Mathematical Reasoning • Topic 1 of 3

Logical Statements

A statement (or proposition) is a sentence that is definitely either true or false — never both, never neither. "12 is divisible by 4" is a statement; "Solve this!" and "Is it raining?" are not. The negation ¬p flips the truth value: the negation of "all CAT toppers study daily" is NOT "no CAT topper studies daily" but the weaker "at least one CAT topper does not study daily". Compound statements join simple ones with connectives: AND (∧) demands both parts, OR (∨) is inclusive and demands at least one. The CAT-relevant skill is reading everyday English into logic precisely — "but", "yet" and "although" are all AND; "unless" usually means "if not". When you negate a compound statement use De Morgan: ¬(p ∧ q) becomes ¬p ∨ ¬q, and ¬(p ∨ q) becomes ¬p ∧ ¬q. Getting the negation right is what separates a valid inference from a trap answer.

✅ Solved examples

1. Which is a statement: (a) "x + 2 = 5" with x unknown, (b) "Mumbai is in India", (c) "Please be quiet"?
Only (b) is definitely true or false, so (b) is a statement. (a) is an open sentence (depends on x); (c) is a command.
2. Negate: "Ravi is tall and thin."
By De Morgan, ¬(p ∧ q) = ¬p ∨ ¬q. So: "Ravi is not tall OR Ravi is not thin."
3. Negate: "He will pass or he will repeat the year."
¬(p ∨ q) = ¬p ∧ ¬q. So: "He will not pass AND he will not repeat the year."
4. Write "She studies hard but does not relax" using connectives, then negate it.
"But" = AND, so it is p ∧ ¬q where p = studies hard, q = relaxes. Negation = ¬p ∨ q = "She does not study hard OR she relaxes."

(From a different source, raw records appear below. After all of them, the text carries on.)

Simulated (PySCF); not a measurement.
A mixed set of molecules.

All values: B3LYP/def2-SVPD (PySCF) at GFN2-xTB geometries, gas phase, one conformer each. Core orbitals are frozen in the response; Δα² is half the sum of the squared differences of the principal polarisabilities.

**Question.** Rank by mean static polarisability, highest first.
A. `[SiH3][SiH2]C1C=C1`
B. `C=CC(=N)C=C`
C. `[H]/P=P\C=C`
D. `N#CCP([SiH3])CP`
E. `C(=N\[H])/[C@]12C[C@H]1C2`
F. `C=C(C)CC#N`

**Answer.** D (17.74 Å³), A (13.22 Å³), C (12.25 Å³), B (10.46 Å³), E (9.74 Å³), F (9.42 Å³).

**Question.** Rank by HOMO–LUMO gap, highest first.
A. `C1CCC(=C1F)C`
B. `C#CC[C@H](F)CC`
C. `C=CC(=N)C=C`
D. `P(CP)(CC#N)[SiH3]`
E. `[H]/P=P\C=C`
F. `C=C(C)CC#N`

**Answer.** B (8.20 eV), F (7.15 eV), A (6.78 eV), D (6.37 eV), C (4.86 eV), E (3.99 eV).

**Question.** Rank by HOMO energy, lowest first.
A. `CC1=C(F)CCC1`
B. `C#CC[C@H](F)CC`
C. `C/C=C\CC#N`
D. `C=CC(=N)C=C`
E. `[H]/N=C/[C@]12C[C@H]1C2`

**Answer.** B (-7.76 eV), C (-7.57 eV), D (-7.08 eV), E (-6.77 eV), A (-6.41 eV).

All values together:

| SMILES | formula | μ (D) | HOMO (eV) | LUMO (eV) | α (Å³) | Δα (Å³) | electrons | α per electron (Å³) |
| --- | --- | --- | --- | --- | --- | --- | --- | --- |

✏️ Practice — try these, take hints as needed

1. Is "This sentence is false" a statement?
A statement must be definitely true or false.
Test: assume it is true, then what?
It contradicts itself either way.
No — it is a paradox, neither true nor false.
2. Negate: "The team is strong and well-funded."
It is p ∧ q.
Apply De Morgan.
¬(p ∧ q) = ¬p ∨ ¬q.
The team is not strong OR not well-funded.
3. Negate: "He takes the bus or the metro."
It is p ∨ q.
De Morgan flips OR to AND.
¬(p ∨ q) = ¬p ∧ ¬q.
He does not take the bus AND does not take the metro.
4. Express "She will attend unless it rains" as an implication.
"Unless" means "if not".
Let r = it rains, a = she attends.
If not r then a.
¬r → a (if it does not rain, she attends).
5. Negate: "All managers are punctual."
This is a "for all" statement.
Its negation is "there exists".
One counterexample suffices.
At least one manager is not punctual.